Scholastic dishonesty cases at UTEP have increased over the last three years.

During the 2013-2014 school year, the university reported 189 cases of academic dishonesty, which includes cheating, plagiarism and collusion (unauthorized collaboration for any school assignments.)

In 2014-2015, the number of cases increased to 225.

This school year, dishonesty cases dramatically increased to 352 cases of scholastic dishonesty were reported. Sixty-five cases were for cheating, 229 for plagiarism and 58 for collusion.

“It’s not surprising,” said Italia Solis, freshmen multimedia journalism major. “They’re lazy, there’s a lot of stress going on and it’s overpowering. I guess they choose the wrong and easy way out.”

Procrastination is one of the main reasons why students cheat or plagiarize and are referred to the Office of Student Conduct and Conflict Resolution, said Director Jovita Simón.

“We have amazing students, but we have busy students. We have students that wear so many different hats, not only are they full-time students, they also work and have family responsibilities,” Simón said. “Any life situation can happen to them, so then they have to ask themselves and say, ‘do I not do the assignment and probably get a zero and fail or do I cheat?’ I tell them there’s another area to look at.”

Simón said that the university has many resources that can help students with their assignments and their studying skills. She hopes to reach more students and help them make better decisions when they feel desperate about exams and assignments. 

“There are some students that don’t know we have an amazing writing center here on campus to assist them,” Simón said. “We want to make sure to disseminate all the information about the resources available for students. We make presentations for new student orientations and in the 1301 classes for freshmen students.”

Some of the consequences that students may suffer from academic cheating are greater than receiving an F on an assignment or exam.

“They may get an F for the course,” Simon said. “The student may risk themselves into suspension or expulsion from the university.”

Solis said that when students try to copy off her work, she does not make a big deal out of it.

“If I see someone glancing over, I’m just like okay and scoot it over, but it has happened that I had people take my paper and then just rewrite it and then turn it in and then having a problem there,” Solis said. “It doesn’t bother me that much, I just do my thing, they would get in trouble for doing that and not me.”

Because of the problem, some professors find it more useful to base their course grades on essay form exams and research papers.

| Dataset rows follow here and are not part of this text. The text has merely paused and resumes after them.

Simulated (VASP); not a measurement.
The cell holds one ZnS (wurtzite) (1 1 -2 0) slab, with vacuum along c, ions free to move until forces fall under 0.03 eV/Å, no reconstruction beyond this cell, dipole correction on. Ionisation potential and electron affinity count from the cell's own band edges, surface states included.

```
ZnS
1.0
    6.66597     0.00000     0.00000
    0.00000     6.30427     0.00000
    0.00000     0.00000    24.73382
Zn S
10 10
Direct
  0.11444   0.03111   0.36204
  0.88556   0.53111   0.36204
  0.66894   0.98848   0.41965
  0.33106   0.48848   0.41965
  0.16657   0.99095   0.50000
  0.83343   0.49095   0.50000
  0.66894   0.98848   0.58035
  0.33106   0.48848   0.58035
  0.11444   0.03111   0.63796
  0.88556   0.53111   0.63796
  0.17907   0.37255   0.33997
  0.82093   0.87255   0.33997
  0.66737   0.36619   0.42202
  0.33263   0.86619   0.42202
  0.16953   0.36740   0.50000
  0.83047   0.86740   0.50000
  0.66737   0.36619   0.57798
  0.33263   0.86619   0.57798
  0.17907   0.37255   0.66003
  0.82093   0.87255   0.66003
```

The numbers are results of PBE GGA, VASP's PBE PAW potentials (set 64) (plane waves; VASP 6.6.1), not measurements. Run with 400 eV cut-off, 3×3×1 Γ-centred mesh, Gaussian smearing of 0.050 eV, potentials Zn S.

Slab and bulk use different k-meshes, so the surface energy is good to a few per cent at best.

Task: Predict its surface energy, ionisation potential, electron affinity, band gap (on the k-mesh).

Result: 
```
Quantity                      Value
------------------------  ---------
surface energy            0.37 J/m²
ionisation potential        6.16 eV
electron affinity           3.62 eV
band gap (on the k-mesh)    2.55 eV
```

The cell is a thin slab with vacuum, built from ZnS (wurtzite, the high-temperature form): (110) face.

“It’s better because it has to do with writing skills, skills of organization and logical thinking that are more valuable to be working on than just factual information,” history professor Sam Brunk said. “It’s harder for a student to be copying off of another student because it is difficult to read an in-class essay exam.”

Brunk said there is a slight chance that his students will pass if they are copying off another student because 50 percent of the grades are based on class essay exams.

Brunk also said that working on grading essays takes more time and that, as a professor, grading 200 essays for auditorium classes is difficult. 

“Oh yeah, it is more work, but I prefer to work a little bit more so that students can learn skills that are important because that is the real reason I do the essay exams,” Brunk said. “But it’s understandable that professors give multiple choice exams, it’s a tremendous amount of work to grade essays.

Professor Brunk recognizes that the pace of the college lifestyle is stressful and has a message for all college students.

“I understand why someone might do it, but it’s a bad approach. You want to stop and think if this is the way you want to live your life,” Brunk said. “Being a college student is making a pledge to take it seriously–in school and in life. Talk to the professors if you find yourself pinned in a corner, get help from them before the exam rather than waiting till the last minute and end up cheating.”

Rene Delgadillo may be reached at [email protected].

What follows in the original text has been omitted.